Sept 2000, It was during a 3 day fast and i remember i was standing in my living room praying and then i seen people all around me. Their hands were all reaching towards me. They were happy, yet at the same time desperate for something and they were reaching out for me to give it to them.. I was in a foreign land and when i tried to focus on their faces to see what nationality they might be they kept changing…They were all colors all sizes and all ages. Although i knew without a doubt God was calling me to these people i had no clue who there people were!
Everyday i asked the Lord in prayer and searched for mission trips to go on, just knowing God wanted me to go, ofcouse! i mean he gave me that vision so i must be leaving any day now.. Well, sense i was leaving any day i prepared to go, i really pressed into the scriptures and spent a lot of time with God… I went to Cross Cultural classes and read books about the mission field.. I was ready! Well, days grew into months and months turned into years…

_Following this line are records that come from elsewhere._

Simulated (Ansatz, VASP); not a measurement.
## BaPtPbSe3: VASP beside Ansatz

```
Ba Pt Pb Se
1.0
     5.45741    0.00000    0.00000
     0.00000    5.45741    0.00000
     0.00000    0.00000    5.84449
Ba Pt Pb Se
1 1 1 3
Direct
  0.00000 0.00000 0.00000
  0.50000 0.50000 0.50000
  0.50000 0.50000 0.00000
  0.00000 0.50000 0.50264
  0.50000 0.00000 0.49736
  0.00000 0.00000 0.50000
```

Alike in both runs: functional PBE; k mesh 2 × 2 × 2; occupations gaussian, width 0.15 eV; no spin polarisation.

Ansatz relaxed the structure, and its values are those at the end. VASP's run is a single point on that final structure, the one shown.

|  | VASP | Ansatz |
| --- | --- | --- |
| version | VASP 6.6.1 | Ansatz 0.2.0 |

May 2002, Maybe that vision wasn’t for me =( maybe it was for when i retire or something.. Ill give up, i have no clue where he wants me to go and he hasn’t given me any idea when im going…Guess ill just keep doing my local outreaches and become a foster mom because it looks like ill never get to go on a missions trip, God forgot about it i guess..
Wow, these foster kids are really making me see things about myself that i didn’t know was there. All these little issues in my life i would have never had to deal with if i hadn’t had these kids.. God is showing me so many areas of my life i still need to work on..
I love volunteering at my church giving food and clothes away to people, and The Mexico outreaches really make me see life in a new light.. I feel Gods love for me as i do these things, I like it here at my church.. im comfortable serving the Lord here and i think this is where he wants me..
Aug 2005, 6am i awake with an urge to go.. I log onto the computer, Lord if you really want me to Go you better show me where this time and when! Please God i trust you..
—The World Race— What’s this? Travel to 11 countries in 11 months planting churches and helping Gods people !!!!! Here God?You say yes! It leaves Jan 7th!!! Im not ready Lord!! You say i am???? I am ready?
The last 5 years were all to prepare me for this trip? All those peoples faces in my vision, i get it now! I wasn’t going to one place you were taking me to many places! how would i have ever known! What a faithful God you didn’t forget me.. You were preparing me for this day… I love you God..
So here i go, im leaving all i know and love, to go on this Word Race God predestined me to be on 4 years ago… But, God has a plan for each and every one of us.. Do you know Gods plan for you?